The service is different from anything currently available because of the mix of searchable databases, as well as Web resources, that it offers. It also operates exclusively over the Web. Other online services, such as Lexis-Nexis and Dialog have established Web presences and do allow searching, but their primary method of access is through a direct dial-up.

Lexis-Nexis does not consider NlightN a competitor, said Judi Schultz, spokeswoman for the company. In the Nexis section alone, there are 5,000 databases, all of which are publications that run the gamut from general news to specific business area. Lexis-Nexis is not an index service; it offers full-text searches of documents and is primarily used by researchers, lawyers, and people, such as journalists or marketers, that need current, accurate information on a variety of topics, Schultz said.

Like Lexis-Nexis, NlightN is not free. Pricing for NlightN is transaction based, rather than per minute. Prices start at 10 cents for an NlightN search that produces successful results, said Brower Murphy, CEO of Library Corp. and creator of NlightN. If the result is not what the user wanted, they do not pay. For example, if you wanted an Internet address, you would pay 10 cents for a successful search. If you wanted to order a dissertation from a university you might pay $10, while a book from a publisher might cost $30, Murphy said.

The costs are substantially less then what you might see if you were searching a service such as Dialog, Murphy said.

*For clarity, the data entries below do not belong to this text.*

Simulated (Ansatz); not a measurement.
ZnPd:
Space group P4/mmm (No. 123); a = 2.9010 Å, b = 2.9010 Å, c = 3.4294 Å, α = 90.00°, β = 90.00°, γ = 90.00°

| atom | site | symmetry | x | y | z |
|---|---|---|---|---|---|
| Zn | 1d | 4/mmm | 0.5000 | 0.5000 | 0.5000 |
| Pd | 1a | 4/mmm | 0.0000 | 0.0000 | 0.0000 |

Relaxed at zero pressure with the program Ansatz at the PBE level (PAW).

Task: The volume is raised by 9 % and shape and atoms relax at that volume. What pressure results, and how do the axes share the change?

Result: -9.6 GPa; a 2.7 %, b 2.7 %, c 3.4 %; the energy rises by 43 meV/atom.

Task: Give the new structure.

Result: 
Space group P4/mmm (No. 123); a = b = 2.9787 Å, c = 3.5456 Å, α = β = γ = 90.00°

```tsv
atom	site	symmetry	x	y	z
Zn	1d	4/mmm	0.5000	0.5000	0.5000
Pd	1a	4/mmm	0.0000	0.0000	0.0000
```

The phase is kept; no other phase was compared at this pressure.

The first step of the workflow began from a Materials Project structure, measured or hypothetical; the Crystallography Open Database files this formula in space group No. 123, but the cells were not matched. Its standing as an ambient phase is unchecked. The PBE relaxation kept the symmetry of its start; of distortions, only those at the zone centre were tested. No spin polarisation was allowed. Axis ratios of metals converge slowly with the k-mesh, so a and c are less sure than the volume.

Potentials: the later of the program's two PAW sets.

The service, which has been in development since 1990, went online May 8. This was slightly earlier than planned because information about NlightN was leaked to the press and the company believed they had to go live. However, they are not yet up to full access capacity.

There are four T1 lines currently in operation, with additional capacity to be added in about a week. Murphy won't reveal the number of visitors, but does say, "We don't want to turn on more traffic right now." Some of the visitors can be attributed to articles in certain editions of Business Week as well as Information Today .

NlightN expects more than one million hits - or visits - a day when it is at full capacity.

Users have to register to order, but the Web site does allow free visits so users can see what the service is about. Once users complete the registration form and give their credit-card number, either by E-mail, fax or phone, they are sent a password in approximately one hour, he said.